Faster tests with PySpark

Introduction

I recently have been working on a pyspark codebase that has been bogged down by long-running tests. One pattern I noticed in the code that I’ve not observed contributes greatly to test runtime is data warehouse queries. (Note that when I say data warehouse in the testing context, I’m referring to a local “warehouse” held in tmp/ for testing purposes.) These reads and writes from the data warehouse are slow and, when multiplied by the hundreds of tests in a codebase, can begin to impact developer velocity negatively.

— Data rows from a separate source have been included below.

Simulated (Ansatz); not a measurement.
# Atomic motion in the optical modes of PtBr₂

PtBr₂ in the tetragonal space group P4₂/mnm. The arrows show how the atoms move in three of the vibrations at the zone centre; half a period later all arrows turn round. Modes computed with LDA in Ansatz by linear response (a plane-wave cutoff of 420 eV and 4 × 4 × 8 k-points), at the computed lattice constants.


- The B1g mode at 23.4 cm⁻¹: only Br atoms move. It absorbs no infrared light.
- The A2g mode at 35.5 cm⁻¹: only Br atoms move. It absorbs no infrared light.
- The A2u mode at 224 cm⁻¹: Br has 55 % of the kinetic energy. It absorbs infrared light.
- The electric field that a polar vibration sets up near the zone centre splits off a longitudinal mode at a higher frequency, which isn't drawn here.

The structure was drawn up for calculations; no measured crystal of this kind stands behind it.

This post will demonstrate a typical example function that I’ve been dealing with and how to restructure it to leverage Python’s unittest.mock library to isolate and patch data warehouse interactions. It will then show how that speeds up test performance.

Example function

Below is an example function that I see often in pyspark code (see below). This function in fact does 3 things: First, it performs a query and extracts some data, then it performs a set of transformations on that data, and then finally it writes the results. This is a traditional ETL process, of course.

def method_orig(spark):
    sql_str = "SELECT foo, bar FROM tmp.table_get"
    df = spark.sql(sql_str)

    # the "main point" of the method function
    res_df = df.filter(F.col("foo") <= F.lit(10))

    # save to table
    table_operations = tableoperations.TableOperations(spark)
    table_operations.addTable(
        res_df,
        "tmp",
        "table_put",
        [],
        storage_location="/tmp/test/",
    )

These types of functions are often the “parent” or main() operations that, when triggered, perform some regular scheduled analysis. In “real life” the data warehouse reads, transformations, and writes are all far more complex, but at the end of the day follow this approximate pattern.

Testing example function

We can write a test for the above function, but it will require a great deal of “set up” and “tear down.” Below is an example of what a test might look like for the example function, based on what I’ve encountered with these pyspark codebases:

def test_method_orig():
    # first set up the table that needs to be read from and populate it
    spark.sql("CREATE DATABASE IF NOT EXISTS tmp")
    spark.sql("DROP TABLE IF EXISTS tmp.table_get")

    rows = [
        Row(foo=1, bar=2),
        Row(foo=11, bar=22),
    ]
    df = spark.createDataFrame(rows)
    df.write.saveAsTable("tmp.table_get")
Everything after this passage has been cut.